Mrs. Gaskell, in Cranford, may claim to have reached perfection by one finished achievement; which embodies the ideal to which we conceive that the work in fiction peculiar to women had been, more or less consciously, directed from the beginning. Probably the art would have been less flawless, if applied—as it was by sister-novelists—to a wider range of persons and subjects. Nothing of quite this kind has been again attempted, and it is not likely that such an attempt would succeed.
We should only notice, in passing, that Mrs. Gaskell left other admirable, and quite feminine, work on more ordinary lines. Wives and Daughters is a delightful love story; while North and South and Mary Barton are almost the first examples of that keen interest in social problems, and the life of the poor, in legitimate novels (not fiction-tracts), which we shall find so favourite a topic of women from her generation until to-day.
FOOTNOTES:
[10] She is writing, again, to Miss Clavering.
[11] When Pride and Prejudice, Emma, and Mansfield Park had all been published.
[12] Fraser’s Magazine, Jan. 1838.
A LONELY SOUL
(Charlotte Brontë, 1816-1855)
The genius of Charlotte Brontë presents several characteristics which do not belong to the more or less orderly development of the earlier women’s work. In the first place she is primarily a romancist, depending far more on emotional analysis than on the exact portraiture of everyday life. Though her materials, like theirs, are gained entirely from personal experience, she clothes them with a passionate imagination very foreign to anything in Miss Burney or Jane Austen. She writes, in other words, because her emotions are forced into speech by that very intensity; not at all from amused observation of life. It would be difficult, indeed, to find outside her few remarkable stories so powerful an expression of passion as felt by women—who do not, as a rule, admit the power of such stormy emotions. Her work is further remarkable for being mainly inspired by memory; while the recognition of responsiveness in women leads her to paint mutual passion as it has been seldom revealed elsewhere.
Much has been written of late years concerning the life of Charlotte Brontë, and we have been told that the mystery is solved at last. For despite the almost startling frankness of Mrs. Gaskell’s famous Life; despite the intimate character of many of her published letters; it has always been recognised that the Charlotte Brontë of the biographers was not the Charlotte Brontë of Jane Eyre and Villette. Now that we have the letters to Monsieur Heger, however, it seems to be a prevailing conclusion that reconciliation, and understanding, are possible. If Charlotte Brontë, like her own Lucy Snowe, was in love with “her master”; if he was perfectly happy in his married life and, however responsive to enthusiastic admiration, found warmer feelings both embarrassing and vexatious; we have discovered the tragedy which fired her imagination, the utter loneliness which taught her to dwell so bitterly on the aching void of unreturned affection, to idealise so romantically the rapture of marriage. Personally we are disposed to accept these interpretations, but not to rely on them for everything. To begin with, it is always dangerous to dwell upon any “explanation” of genius; and, in the second place, it was not Charlotte Brontë’s experiences (which others have suffered), but the nature awakened by them, which determined their artistic expression.

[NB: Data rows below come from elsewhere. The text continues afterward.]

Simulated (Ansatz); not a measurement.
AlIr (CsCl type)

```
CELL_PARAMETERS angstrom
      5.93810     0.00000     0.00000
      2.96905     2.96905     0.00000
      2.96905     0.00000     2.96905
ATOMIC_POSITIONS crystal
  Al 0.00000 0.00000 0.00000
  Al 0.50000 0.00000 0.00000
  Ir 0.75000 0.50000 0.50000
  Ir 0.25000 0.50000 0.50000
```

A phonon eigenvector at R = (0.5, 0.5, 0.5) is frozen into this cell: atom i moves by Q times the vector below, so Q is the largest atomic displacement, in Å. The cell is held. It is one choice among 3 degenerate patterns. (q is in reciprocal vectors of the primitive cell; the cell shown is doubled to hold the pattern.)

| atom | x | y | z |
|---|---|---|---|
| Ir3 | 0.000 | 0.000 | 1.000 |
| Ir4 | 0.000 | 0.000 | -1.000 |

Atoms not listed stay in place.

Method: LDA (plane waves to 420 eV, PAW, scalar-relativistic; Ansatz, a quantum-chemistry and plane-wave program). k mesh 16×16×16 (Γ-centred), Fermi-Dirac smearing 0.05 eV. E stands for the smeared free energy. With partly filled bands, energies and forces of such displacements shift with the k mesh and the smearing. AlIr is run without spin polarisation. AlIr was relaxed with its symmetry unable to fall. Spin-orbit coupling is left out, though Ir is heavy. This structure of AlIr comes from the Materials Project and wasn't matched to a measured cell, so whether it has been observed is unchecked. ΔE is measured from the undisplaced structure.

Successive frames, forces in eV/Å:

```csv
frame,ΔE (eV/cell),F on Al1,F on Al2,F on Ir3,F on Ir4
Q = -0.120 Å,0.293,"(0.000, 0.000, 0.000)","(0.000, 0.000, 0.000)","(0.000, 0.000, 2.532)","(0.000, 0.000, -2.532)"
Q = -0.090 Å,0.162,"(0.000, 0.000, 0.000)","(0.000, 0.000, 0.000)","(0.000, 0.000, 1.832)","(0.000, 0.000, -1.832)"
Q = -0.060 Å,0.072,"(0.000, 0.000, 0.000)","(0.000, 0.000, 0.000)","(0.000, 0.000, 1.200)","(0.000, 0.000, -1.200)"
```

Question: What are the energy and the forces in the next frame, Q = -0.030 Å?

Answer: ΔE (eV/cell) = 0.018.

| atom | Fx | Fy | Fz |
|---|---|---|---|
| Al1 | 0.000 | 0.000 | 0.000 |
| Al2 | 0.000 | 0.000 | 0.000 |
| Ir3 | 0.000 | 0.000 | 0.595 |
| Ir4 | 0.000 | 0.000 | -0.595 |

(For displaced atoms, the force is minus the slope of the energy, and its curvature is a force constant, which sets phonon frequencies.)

Part of the difficulty arises from the two almost contradictory methods in which she “worked up” her stories. She had remarkable powers of observation and borrowed from real life as recklessly as Shakespeare borrowed plots, with very similar indifference to possible criticism. In this matter, indeed, she cannot be altogether acquitted of malice or spite; and we do not learn with unmixed pleasure how many “originals” actually existed for her dramatis personæ.